Exam project

When the teaching in our course finishes you are to hand in a project. The formal requirements are found here along with details on grading. The exam period runs until August 23 at 10 AM.

In this blog post we want to expand a little bit on how a good project will look. The focus of the project is to pose and interesting question to data that can be collected publicly and attempt to answer it. Importantly, more points are given to projects that collect/construct a data set independently (e.g. through API services or with the use of scraping).
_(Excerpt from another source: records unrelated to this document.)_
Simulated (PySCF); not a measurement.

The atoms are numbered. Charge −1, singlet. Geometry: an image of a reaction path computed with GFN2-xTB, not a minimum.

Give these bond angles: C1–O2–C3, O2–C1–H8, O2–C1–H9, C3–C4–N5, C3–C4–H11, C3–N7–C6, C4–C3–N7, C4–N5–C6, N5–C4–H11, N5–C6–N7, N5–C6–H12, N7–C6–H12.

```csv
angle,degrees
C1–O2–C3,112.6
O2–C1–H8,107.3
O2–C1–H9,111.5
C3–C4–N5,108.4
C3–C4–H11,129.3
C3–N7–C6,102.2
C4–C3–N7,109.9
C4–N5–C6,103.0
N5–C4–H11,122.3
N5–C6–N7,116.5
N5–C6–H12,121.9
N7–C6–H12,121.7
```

We emphasize that some good projects use machine learning for modeling a variable of interest, while some good projects use machine learning to parse text data. When using machine learning we DO NOT EXPECT that you use any tools beyond this course, i.e. other than logistic and linear regression with regularization. Other projects are great without even using machine learning, by collecting and structuring interesting or challenging data and providing descriptive statistic and good visualizations. Therefore, you should always ask yourself: what does modeling an outcome provide of value? is it interesting? Some of the best project simply visualize data and demonstrate a good understanding through visualization and descriptive statistics.

We also note that a good project is succinct and to the point. You should describe your data structuring at a high level to convey what you have done. Sometimes many hundred lines of complicated code can be stated quite briefly to get the essence.

Earlier projects span quite different subject, data sets, writing styles and use of machine learning.